Does the Demolition of Building Spaces Come With a Cost? (Video)
What happens when a building is both futuristic and visionary in its own time, but has its life cut short when it is demolished? Is the cost of maintaining such a building so great that it has to be destroyed? This is the topic of a new documentary called A Necessary Ruin: The Story of Buckminster Fuller and the Union Tank Car Dome.
The following is a trailer for this 30 minute documentary, which I think poses some interesting questions for us to consider when taking part in the demolition of building spaces. As you watch it, ask yourself how you would make a decision about whether to salvage, renovate, demolish or create a “memorial icon” of a building:
When and How Would You “Pull the Plug” on a Building?
Let’s go back to this question about the making of a building icon. By definition an “icon” is a a sign or representation that stands for its object by virtue of a resemblance or analogy to it. (Definition here) Considering this, at what point does a building become more than a sum of its parts in the minds of a people? And what makes its iconic status live on through decades and even generations?
The fate of a building seems to lead toward its evolution as a ruin. Maintenance is economically costly, yet its demolition can bear an emotional or intellectual toll in a people and/or place. So, what I ask is how can we either physically or virtually preserve a building that is lost to the perils of time? … Especially, when you stop to consider what innovations like the internet and computer modeling can do to preserve a living icon of a building and the perception received by its occupants both collectively and personally.

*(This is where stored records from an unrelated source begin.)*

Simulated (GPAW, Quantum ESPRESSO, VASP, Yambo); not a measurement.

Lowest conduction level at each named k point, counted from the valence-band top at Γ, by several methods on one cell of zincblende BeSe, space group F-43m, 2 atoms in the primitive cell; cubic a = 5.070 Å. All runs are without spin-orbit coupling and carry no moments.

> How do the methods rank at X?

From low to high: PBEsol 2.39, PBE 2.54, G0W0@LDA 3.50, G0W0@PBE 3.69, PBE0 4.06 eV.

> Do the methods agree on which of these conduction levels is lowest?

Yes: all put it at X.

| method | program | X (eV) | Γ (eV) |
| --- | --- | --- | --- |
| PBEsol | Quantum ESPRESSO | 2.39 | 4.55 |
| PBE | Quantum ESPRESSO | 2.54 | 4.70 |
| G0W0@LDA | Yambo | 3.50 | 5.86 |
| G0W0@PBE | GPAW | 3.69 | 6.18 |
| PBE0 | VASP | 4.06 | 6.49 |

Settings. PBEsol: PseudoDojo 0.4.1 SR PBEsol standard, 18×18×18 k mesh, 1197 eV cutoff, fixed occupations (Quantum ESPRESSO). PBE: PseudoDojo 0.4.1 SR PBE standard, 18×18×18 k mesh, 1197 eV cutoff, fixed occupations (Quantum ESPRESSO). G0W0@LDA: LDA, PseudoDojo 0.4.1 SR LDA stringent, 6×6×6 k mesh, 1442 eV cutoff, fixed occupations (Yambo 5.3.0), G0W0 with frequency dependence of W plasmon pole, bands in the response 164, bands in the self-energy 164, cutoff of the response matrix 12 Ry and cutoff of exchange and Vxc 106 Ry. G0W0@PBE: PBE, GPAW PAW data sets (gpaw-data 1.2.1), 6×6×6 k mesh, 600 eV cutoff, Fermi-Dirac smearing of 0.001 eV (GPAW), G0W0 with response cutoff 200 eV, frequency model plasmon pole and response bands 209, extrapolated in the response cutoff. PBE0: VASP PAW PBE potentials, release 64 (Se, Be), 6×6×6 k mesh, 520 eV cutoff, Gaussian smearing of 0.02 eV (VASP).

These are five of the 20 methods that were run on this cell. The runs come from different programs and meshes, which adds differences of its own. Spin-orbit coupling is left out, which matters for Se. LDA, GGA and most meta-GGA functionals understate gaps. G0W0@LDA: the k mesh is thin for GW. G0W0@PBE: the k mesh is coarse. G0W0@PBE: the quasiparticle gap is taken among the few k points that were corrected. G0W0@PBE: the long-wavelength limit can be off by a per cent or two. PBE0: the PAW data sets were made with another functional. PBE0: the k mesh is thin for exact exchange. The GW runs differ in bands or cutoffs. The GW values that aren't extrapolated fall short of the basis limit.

Is a building that reaches a certain “status” ever truly demolished? And how can you interpret what that status is? Is true preservation solely a physical renovation and maintenance mindset? Or does it lend itself more toward using a building to educate and inspire those who experience it in some form?
As an architectural designer, you should ask yourself these questions as you design building spaces; for, when trying to achieve great architecture, starting with an end in mind can give you both inspiration and some great ideas — carrying through your design process into the quality of life for your building.